A growing number of banks are promoting “rising rate” CDs, which allow savers to boost their return if interest rates go up.
They’re playing to fears that anyone who locks in a long-term rate now will suffer when the Federal Reserve finally starts pushing interest rates back up.
Unfortunately, most of ones we’ve looked at aren’t very good deals.
The “Raise Your Rate CD” from Ally Bank is one of the few that seems worthwhile.
This 24-month certificate of deposit starts out paying 1.99% APY, which is reasonably close to the 2.25% APY you can earn with the best nationally available 2-year CD.
If Ally raises the rate on its 2-year CDs, you can call the bank and say, “Increase my rate.” Your CD will then earn the new rate until the certificate of deposit matures.
When do you make that call? After the rate goes up to 2.09% or maybe 2.15%?
If you raise your rate too early, you miss out on possible higher returns. If you raise it too late, you lose earlier increases.
But hey, you’re earning a very competitive rate right from the start and it can only get better.
Bank of America offers a similar opportunity to raise the interest rate on its 18-month “Opt-UP CD.”
The big difference is the initial interest rate — a paltry 1.25% APY.
That’s considerably less than the best 12-month CDs are paying right now, and interest rates are simply not going to increase enough to make Bank of America’s CD a better investment.

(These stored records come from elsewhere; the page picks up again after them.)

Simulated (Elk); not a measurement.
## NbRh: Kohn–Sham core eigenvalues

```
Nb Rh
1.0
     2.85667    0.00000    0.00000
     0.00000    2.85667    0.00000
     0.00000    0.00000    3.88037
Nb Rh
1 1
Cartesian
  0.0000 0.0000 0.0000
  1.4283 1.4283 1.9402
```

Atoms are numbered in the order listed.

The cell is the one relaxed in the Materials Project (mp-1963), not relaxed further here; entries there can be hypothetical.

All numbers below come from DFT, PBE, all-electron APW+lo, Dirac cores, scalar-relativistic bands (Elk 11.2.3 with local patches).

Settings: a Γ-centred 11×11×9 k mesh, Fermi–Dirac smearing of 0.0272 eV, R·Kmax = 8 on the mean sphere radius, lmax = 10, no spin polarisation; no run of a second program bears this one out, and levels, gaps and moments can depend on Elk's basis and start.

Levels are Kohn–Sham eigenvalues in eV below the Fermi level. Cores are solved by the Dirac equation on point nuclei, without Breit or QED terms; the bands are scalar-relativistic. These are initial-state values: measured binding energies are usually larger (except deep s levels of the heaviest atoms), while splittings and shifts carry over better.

First Midwest Bank offers savers in Illinois, Indiana, Iowa and southern Wisconsin a 32-Month Rising Rate CD that takes the guesswork out of picking a higher rate.
It opens at 1.41% APY and automatically increases every eight months until it matures at 2.41% APY.
But why would you want to do that when you can earn 2.75% or 2.50% APY on a 36-month CD from any number of banks, collecting the full yield for the full term?
Bottom line: Be skeptical. Most rising rate CDs are a better marketing gimmick than savvy investment.